Details
-
Bug
-
Status: Resolved
-
Major
-
Resolution: Fixed
-
0.7.0
-
Zeppelin server from a month old master snapshot
Description
We saw below exception stack when Zeppelin server tries to start a new interpreter process, for example, Spark interpreter. It was really hard to debug and the only way to capture real root cause, was to add
LOG="/tmp/interpreter.sh-$$.log"
date >> $LOG
set -x
exec >> $LOG
exec 2>&1
to $zeppelinhome/bin/interpreter.sh file
so all stdout and stderr from the interpreter.sh would go to that file.
So it showed real problem
Exception in thread "main" org.apache.spark.SparkException: Keytab file: /home/<username>/.kt does not exist at org.apache.spark.deploy.SparkSubmit$.prepareSubmitEnvironment(SparkSubmit.scala:555) at org.apache.spark.deploy.SparkSubmit$.submit(SparkSubmit.scala:158) ...

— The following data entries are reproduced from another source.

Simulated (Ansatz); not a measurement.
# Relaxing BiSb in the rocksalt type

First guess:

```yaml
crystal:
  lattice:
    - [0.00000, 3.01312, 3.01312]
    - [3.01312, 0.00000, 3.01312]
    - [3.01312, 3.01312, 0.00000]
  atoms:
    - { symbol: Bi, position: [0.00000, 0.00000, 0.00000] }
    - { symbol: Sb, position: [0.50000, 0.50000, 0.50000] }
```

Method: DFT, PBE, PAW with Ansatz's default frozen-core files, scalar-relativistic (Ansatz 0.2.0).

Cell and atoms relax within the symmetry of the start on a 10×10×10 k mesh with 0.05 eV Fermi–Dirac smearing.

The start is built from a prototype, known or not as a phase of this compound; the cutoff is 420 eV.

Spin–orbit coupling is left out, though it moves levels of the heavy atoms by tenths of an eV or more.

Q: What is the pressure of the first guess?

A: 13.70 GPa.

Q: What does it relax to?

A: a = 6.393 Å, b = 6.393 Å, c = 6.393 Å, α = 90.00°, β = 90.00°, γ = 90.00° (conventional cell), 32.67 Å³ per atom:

while all other Zeppelin logs and note output was showing misleading "Connection refused" - see below stack
ERROR [2017-01-18 16:54:38,533] ({pool-2-thread-2} NotebookServer.java[afterStatusChange]:1645) - Error org.apache.zeppelin.interpreter.InterpreterException: org.apache.zeppelin.interpreter.InterpreterException: org.apache.thrift.transport.TTransportException: java.net.ConnectException: Connection refused at org.apache.zeppelin.interpreter.remote.RemoteInterpreter.init(RemoteInterpreter.java:232) at org.apache.zeppelin.interpreter.remote.RemoteInterpreter.getFormType(RemoteInterpreter.java:400) at org.apache.zeppelin.interpreter.LazyOpenInterpreter.getFormType(LazyOpenInterpreter.java:105) at org.apache.zeppelin.notebook.Paragraph.jobRun(Paragraph.java:316) at org.apache.zeppelin.scheduler.Job.run(Job.java:176) at org.apache.zeppelin.scheduler.RemoteScheduler$JobRunner.run(RemoteScheduler.java:329) at java.util.concurrent.Executors$RunnableAdapter.call(Executors.java:471) ...
The issue might be that after interpreter.sh is started and exits right away -
https://github.com/apache/zeppelin/blob/master/zeppelin-interpreter/src/main/java/org/apache/zeppelin/interpreter/remote/RemoteInterpreterManagedProcess.java#L121
this does not get captured anywhere. The only sign you'll see on Zeppelin side is "Connection refused" as Zeppelin wouldn't be able to connect to a new interpreter process. We saw different root causes (above error from spark-submit that keytab file doesn't exist is just one of them), and every time we had to add tracing into interpreter.sh to capture real problem.
We think there are two possible ways to improve that:
1) capture fact that interpreter.sh bails out (and don't try to connect in https://github.com/apache/zeppelin/blob/master/zeppelin-interpreter/src/main/java/org/apache/zeppelin/interpreter/remote/RemoteInterpreterManagedProcess.java#L132 as it'll produce expected "Connection refused")
2) if one point 1) isn't possible for some reason (although I don't why that would be) - at least capture errors produced by interpreter.sh so error stack in Zeppelin log files and paragraph output that kicked off interpreter start would have some meaningful information.